About this class
This class will focus on classical “statistical learning”. We can discuss whether to attempt “modern” work (e.g., neural networks) in second semester after learning some of the foundations.
Goals
-
You will see numerical evidence and do experiments to discover facts about probability and statistics.
-
You will be able to analyze a dataset using R. You will know how to ask interesting questions and answer them with statistical reasoning.
-
You will know how to reason statistically using probability. For example, you will know how to compute the probability of an occurrence assuming some hypotheses is true (p-values and more).
-
You will have a medium-deep understanding of bias and variance.
- You will know the mathematical definitions.
- You will know how to reason informally about whether a process is “high variance” or “low variance” and the consequences.
- You will know about the bias-variance tradeoff and you will have experienced it in action while working with data.
-
You will be a competent R user, comfortable with the tools from the R for Data Science book. In particular, you will be able to make any infographic from the raw underlying data (using
ggplot
). -
You will know the basics of using linear regression to model a process. You will do a small amount of analysis of the errors in the predictions of a linear model.
Understanding First
Machine learning is a massive field. The breadth of knowledge required to actually understand the magic is beyond the reach of almost all high school students. Understanding a single corner of it well could be a Ph.D. thesis.
A course like this has to cut corners and emphasize certain topics even more than a college course would. You can influence what we study by asking questions and showing your thinking - right or wrong.
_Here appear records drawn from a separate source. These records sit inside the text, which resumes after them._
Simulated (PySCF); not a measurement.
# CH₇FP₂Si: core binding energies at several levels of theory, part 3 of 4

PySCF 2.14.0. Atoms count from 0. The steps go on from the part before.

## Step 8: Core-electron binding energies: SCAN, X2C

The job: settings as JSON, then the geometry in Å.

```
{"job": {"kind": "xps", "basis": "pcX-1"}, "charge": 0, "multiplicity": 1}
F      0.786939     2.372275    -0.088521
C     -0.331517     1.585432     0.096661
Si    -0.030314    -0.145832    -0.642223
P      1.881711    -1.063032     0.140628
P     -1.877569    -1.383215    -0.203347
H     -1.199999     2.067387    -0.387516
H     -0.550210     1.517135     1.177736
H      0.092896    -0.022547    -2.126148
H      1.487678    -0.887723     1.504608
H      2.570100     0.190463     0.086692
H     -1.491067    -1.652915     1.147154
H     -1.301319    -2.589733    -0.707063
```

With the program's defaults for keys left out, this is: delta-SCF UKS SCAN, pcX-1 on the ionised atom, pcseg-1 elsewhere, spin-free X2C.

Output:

I will pick a sequence of topics that lead to an understanding of something. I will emphasize reasoning over memorizing. If it’s hard to understand exactly why something happens, we will at least look at experimental evidence and talk about it.
After this class
You might not master every topic we study. Master some of them. When you have to explain what you learned in the class, mention only the topics you believe you understand well.
Your credibility (and mine) will be questioned. Nobody is going to believe you really did anything except copy the instructor’s code and change a few things. Whatever you really learned, you will need to demonstrate mastery of in the face of skepticism.
When I summarized this view in class, I wrote the equation “HSML=BS”. Do everything you can to refute that view.
Misc
- You will be able to decompose a complicated event into simpler events and think about it using conditional probabilities. This includes calculating probability, expected value, and variance.